Mark W. Olson, chairman of the Public Company Accounting Oversight Board (PCAOB) has resigned effective July 31, one year before his second term was due to end. Olson was appointed to his position in 2006 by Securities and Exchange Commission (SEC) Chairman Christopher Cox. Olson's replacement will be named by Mary Schapiro, current head of the SEC.
Olson said in an interview with The New York Times that he had intended to stay until his term expired in 2010, but that, "As I passed my 66th birthday, I began to think it was time to move away from an everyday C.E.O. responsibility." He said that Schapiro had not asked him to leave.
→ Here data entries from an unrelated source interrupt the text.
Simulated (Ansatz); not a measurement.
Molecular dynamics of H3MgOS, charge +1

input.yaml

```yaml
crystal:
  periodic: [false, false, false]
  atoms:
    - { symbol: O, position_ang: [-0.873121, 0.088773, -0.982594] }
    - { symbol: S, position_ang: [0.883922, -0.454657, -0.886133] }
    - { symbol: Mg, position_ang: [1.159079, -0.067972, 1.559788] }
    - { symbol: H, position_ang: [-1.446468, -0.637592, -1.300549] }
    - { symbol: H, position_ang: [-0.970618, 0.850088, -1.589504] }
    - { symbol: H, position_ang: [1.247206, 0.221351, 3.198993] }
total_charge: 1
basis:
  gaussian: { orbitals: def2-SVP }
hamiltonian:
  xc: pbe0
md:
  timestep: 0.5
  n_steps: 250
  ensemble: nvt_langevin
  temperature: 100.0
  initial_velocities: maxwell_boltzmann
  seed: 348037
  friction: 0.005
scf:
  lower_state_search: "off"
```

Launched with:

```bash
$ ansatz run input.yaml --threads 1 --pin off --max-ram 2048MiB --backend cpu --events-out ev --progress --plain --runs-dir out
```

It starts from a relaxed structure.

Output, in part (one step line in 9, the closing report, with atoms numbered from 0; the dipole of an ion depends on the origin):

In a statement Schapiro said, "Mark has been an effective steward of the PCAOB and under his able leadership, the PCAOB has taken significant steps to improve auditor oversight."
AICPA President and CEO Barry Melancon said that Olson has been "fair and open, and committed to the mission of the PCAOB and public interest."
Olson was the second chairman of the PCAOB, which was established under the Sarbanes-Oxley Act of 2002. He succeeded William McDonough.
Two other board members have completed their two-year terms and will be replaced by Schapiro. One of the three appointments Shapiro will be making after consultation with the Board of Governors of the Federal Reserve System and the Secretary of the Treasury must be a certified public accountant. The Sarbanes-Oxley Act requires that two of the five Board members be or have been certified public accountants.
Under Olson's leadership, the PCAOB replaced Auditing Standard No. 2 with Auditing Standard No. 5 which was designed to emphasize internal controls risk and reduce the cost of PCAOB audits. Olson also tried to meet the requirement of the law that the PCAOB audit foreign firms whose securities trade in the U.S., but the board achieved only limited success. The European Commission has tried to block the audits, the Times reports.
"We have indicated we can be increasingly reliant" on other regulatory bodies, Olson said on Monday in his interview with the Times, "but the starting point has to be joint inspections, so we can get to know each other."
In addition to addressing audits of foreign firms, the new chairman will be confronted with a suit to be heard in the Supreme Court this fall that challenges the constitutionality of the PCAOB.